Last month, I co-created a writing group.
Two friends from my college writing program and I all voiced a mutual desire to receive feedback on projects we’ve been working on post-degrees (albeit, very intermittently post-degrees). While we deeply enjoy one another’s company—oh, how good it is to discuss books and writing and poetry again!—we’re a hodgepodge group of sorts. Well, that is, our projects are all very different.
For me, last year I began the tumultuously slow process of writing a young adult novel, and I wanted someone else to read the pages and point out glaring character development issues, plot inaccuracies, etc. Another friend is working on a historical fiction novel set during WWII, and the other is working on her poetry collection. Again, it’s quite the variety. And while I’m certainly no poetry expert, and they don’t often read YA fiction, I’ve already found their feedback to be immensely helpful.
(For the most part) outsiders of the YA world, their fresh perspective is revitalizing. They’ve only read the first three chapters and already I can see that I’ve got some work to do, and I’m excited to revise. And while, in my opinion, these outcomes alone immensely validate our meetings, this is not the sole reason why I added one more thing to my already full calendar.
I committed to my writing group—and the other members agree with me—for a sense of accountability to create new material.
Perhaps you’re not like us. Perhaps you have excess pockets of time and energy left in your day to create. And if that is you, kudos. But that is not us. We are busy. Our lives are filled with work, relationships, social activities, errands, working out (or, you know, thinking about working out), and the list could go on for a thousand years.
A while back, I wrote a blog post about making time to write. I was so optimistic that I could commit to it and make it work. And I was so wrong. But a writing group has clout. And I’m excited to try this out. I’m excited to see what I can create and excited to help others create.
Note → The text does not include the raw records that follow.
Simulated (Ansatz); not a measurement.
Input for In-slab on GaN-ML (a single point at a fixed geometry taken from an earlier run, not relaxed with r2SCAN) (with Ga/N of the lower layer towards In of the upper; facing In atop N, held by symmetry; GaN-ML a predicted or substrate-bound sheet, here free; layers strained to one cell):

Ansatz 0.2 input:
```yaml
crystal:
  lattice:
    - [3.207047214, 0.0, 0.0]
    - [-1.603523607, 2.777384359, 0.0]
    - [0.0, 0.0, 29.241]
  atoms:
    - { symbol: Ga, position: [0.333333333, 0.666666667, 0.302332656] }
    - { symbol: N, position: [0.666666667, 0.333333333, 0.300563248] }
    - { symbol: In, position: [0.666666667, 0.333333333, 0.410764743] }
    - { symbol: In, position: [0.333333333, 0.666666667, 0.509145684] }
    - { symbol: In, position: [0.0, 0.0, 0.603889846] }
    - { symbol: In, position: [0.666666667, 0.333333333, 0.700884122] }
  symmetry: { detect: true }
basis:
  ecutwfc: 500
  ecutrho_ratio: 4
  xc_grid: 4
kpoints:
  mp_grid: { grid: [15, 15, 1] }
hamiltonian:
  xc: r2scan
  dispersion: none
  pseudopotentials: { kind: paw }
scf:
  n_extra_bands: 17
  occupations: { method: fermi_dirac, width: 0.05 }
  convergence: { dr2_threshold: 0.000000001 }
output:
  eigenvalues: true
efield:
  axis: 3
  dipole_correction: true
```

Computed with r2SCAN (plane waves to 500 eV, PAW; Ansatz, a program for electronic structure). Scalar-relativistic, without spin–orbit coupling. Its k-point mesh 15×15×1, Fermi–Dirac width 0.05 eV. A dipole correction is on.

So, want to be a part of a writing group? I have no fancy Internet tips on how to connect with other writers in your area. In fact, I have very little advice about this. I knew a plethora of writers and desired to do this for years before it finally happened.
But, you don’t have to know a lot of writers to get great feedback on your work. Ask anyone in your network: friends, family, former teachers, librarians, avid readers. But really, readers love to let you know what they liked and what they didn’t. Before you know it, you’ll be swimming in feedback.
And if that doesn’t work? Well then, there are always editors!